Midwest Overview - May 2010


May Features Improving Growing Weather

Planting of corn and soybeans was well ahead of normal at the beginning of May, but as the month started producers were concerned about the development newly emerging corn. Much cooler than normal weather held over most of the corn and soybean belt the first two weeks of the month. Average daily temperatures the first half of the month were from 2°F to 3°F above normal along and south of the Ohio River. However, temperatures northwest of the Ohio River were from near normal from southwestern Missouri through central Illinois and Indiana, falling off to 6°F to 8°F below normal in western Iowa and Minnesota (Figure 1). The second half of the month saw little change in the Ohio Valley, but temperatures in the remainder of the region were near to much above normal (Figure 2), as much as 10°F above normal in the eastern Michigan Upper Peninsula. When all was said and done at the end of the month, temperatures ended up near normal along and west of the Mississippi River, and 2°F to 4°F above normal east and north (Figure 3).

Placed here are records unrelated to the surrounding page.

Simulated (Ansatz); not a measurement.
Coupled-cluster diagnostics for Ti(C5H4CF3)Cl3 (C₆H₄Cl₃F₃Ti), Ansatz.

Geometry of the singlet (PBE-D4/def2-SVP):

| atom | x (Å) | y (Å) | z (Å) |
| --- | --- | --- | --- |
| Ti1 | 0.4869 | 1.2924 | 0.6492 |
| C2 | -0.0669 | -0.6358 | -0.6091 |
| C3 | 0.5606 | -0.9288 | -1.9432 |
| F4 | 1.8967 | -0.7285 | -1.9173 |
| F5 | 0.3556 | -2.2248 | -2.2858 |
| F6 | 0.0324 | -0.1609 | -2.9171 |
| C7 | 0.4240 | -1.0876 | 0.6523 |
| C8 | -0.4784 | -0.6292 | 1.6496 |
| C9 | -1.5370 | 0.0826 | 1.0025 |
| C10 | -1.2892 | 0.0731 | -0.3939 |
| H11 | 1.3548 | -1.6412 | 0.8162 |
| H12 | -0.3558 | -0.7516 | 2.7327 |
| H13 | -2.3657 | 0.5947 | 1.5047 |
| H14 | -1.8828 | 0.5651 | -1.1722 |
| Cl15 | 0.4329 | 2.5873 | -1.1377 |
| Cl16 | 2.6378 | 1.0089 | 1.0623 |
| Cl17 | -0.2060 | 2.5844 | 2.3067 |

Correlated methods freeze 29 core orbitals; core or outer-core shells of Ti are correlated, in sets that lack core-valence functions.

During the last week of May, 29 locations in the Midwest recorded their highest daily maximum temperatures for the month, including 97°F at Cambridge, OH on May 29.
 

Precipitation

Most of the region received normal to well above normal precipitation in May with the exception of a band from western Iowa northeastward across the Upper Peninsula of Michigan (Figure 4). Precipitation in this band was generally only 50 to 75 percent of normal. The area of Extreme Drought depicted on the U.S. Drought Monitor in northeastern Wisconsin and the Michigan U. P. expanded by the end of the month. In contrast, precipitation over northwestern Minnesota and much of Kentucky was twice normal. Thunderstorms that caused widespread flooding in Tennessee on May 1 extended into Kentucky dropping five to ten inches of rain in two days. The record-breaking rainfall was quickly followed by historic flooding along many rivers in Kentucky that in some cases took weeks to fall below flood stage. The two-day storm shattered one- and two-day rainfall records in many places and monthly totals approached all-time records for May. Recurrence intervals across south-central Kentucky were estimated to be as high as 200-years for counties along the Tennessee border. Bowling Green was hardest hit with 10.14” received at the Warren County Mesonet station. Nearly five inches of rain fell each day in Bowling Green which ranks as the 6th (4.92”) and 8th (4.75”) highest daily rainfall totals since 1900. This storm was notable in that while most of the previous one- and two-day record rain events in the region were produced by systems that were tropical in origin, the May 1-2 storm was extratropical in nature. At least five people were killed across central Kentucky and damage estimates surpassed $30 million.

Snow fell in the upper Midwest the first week of May, with as much as five to seven inches in the Michigan U. P. The snow and cold weather in the upper Midwest caused serious damage to the ginseng crop in northern Wisconsin, with estimates that 80 to 90 percent of the 1,400 acres of crop was destroyed or damaged.
 

Spring Season Very Warm, Variable Precipitation

The spring season (March, April, May) in the Midwest ranked in the top five warmest for six of the nine Midwestern states, and it was the warmest on record for Michigan (Figure 5). Spring average temperatures ranged from 1°F above normal in much of Missouri to 5°F to 6°F above normal from northern Minnesota southeastward to northern lower Michigan (Figure 6). Spring precipitation was normal to above normal from Missouri into the southeastern half of Iowa, northwestern Illinois, and across northern Indiana and southern lower Michigan (Figure 7). Precipitation was 150 to 200 percent of normal across northwestern Minnesota. In contrast, precipitation was less than 50 percent of normal across the Upper Peninsula of Michigan.